Indiana utility’s $76 million solar project divides consumer advocates
The state consumer advocate says the 50 MW project is a bad deal for ratepayers, but others say Indiana can’t delay on clean energy.
Indiana consumer advocates are split over a solar proposal that would boost clean energy in the state but at a high cost-per-kilowatt to customers.
The state agency that represents ratepayers says Vectren’s $76 million project is a bad deal for everyone but the utility, which would build and own the plant.
In testimony to state regulators, the Indiana Office of Utility Consumer Counselor said the project is “structured to deliver financial and public relations benefits to Vectren under the otherwise noble guise of developing clean energy.”
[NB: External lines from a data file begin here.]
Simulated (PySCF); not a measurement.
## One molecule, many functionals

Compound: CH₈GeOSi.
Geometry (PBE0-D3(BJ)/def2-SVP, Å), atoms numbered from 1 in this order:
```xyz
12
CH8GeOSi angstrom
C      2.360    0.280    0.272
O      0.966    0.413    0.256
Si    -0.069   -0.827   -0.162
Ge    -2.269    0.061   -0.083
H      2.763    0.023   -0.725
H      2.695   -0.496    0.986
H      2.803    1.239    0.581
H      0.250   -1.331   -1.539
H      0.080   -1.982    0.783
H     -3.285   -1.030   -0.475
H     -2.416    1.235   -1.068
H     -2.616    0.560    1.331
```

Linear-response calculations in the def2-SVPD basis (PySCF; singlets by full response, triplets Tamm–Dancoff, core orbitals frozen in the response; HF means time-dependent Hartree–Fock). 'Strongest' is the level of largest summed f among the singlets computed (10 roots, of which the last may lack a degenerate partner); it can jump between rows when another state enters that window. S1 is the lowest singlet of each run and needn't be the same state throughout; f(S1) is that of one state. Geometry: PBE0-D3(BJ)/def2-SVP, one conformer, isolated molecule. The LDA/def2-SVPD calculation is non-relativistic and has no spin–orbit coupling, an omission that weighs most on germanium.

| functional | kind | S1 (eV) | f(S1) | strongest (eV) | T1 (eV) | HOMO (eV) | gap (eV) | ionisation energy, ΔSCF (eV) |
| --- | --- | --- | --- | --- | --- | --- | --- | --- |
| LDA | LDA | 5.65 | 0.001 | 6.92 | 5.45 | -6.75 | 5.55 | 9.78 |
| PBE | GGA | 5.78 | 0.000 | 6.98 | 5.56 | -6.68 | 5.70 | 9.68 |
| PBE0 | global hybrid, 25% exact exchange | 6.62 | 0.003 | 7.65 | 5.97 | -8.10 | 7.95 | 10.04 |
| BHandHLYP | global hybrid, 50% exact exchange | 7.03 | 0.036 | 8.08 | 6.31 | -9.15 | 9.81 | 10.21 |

A nonprofit consumer advocate, though, says that while the 50 megawatt project isn’t perfect, the state’s clean energy transition can’t wait for such a plan.
“We can sit here and argue — which we have for decades — about the way we regulate utilities, the way in which we recover costs,” said Kerwin Olson, executive director of Citizens Action Coalition. “But the planet’s not waiting for that conversation to conclude.”
Citizens Action Coalition has a history of supporting clean energy and fighting utilities over rate hikes. In this case, the Sierra Club agrees with it, arguing that the project’s biggest problem is that it’s too small.
Diversification’s price tag
Vectren, a small utility in southwest Indiana, announced plans in February to build a 50 MW solar plant as part of its “Smart Energy Future Strategy.” The company relies almost exclusively on coal, and the plan would diversify its generation by retiring coal plants and building the solar plant and a 700 MW natural gas plant. Vectren said the added solar would help meet the needs of corporate and industrial customers with renewable energy goals.
The state consumer advocate argued in a separate case about the gas plant that Vectren doesn’t need the new capacity because customer demand has decreased, and it makes the same complaint against the solar plant. And the solar farm doesn’t meaningfully diversify the company’s generation mix, the agency said.
The agency also complains that Vectren didn’t seek competitive bids, which would have led to much lower costs. Instead, Vectren exclusively sought a build-to-own solar project that allows for a traditional utility model for recovering “significantly higher” costs from customers, according to utility analyst John Haselden.
Vectren calculated the plant would need to earn 7 cents per kWh to break even, a confidential figure revealed in an improperly redacted testimony document filed by Alliance Coal. Haselden testified that a more competitive process could drive the costs down to 4 to 5 cents per kWh.
That lower figure would be in line with a recent deal between co-op Hoosier Energy and the 200 MW Riverstart Solar Park, Haselden said. He also cited a recent request for generation proposals from Indiana utility NIPSCO that brought an average bid of 3.6 cents per kWh for solar PPAs.
The National Renewable Energy Laboratory’s most recent report on the solar industry set a levelized cost benchmark of 4.4 to 6.1 cents per kWh for utility-scale one-axis tracking systems like the one planned by Vectren.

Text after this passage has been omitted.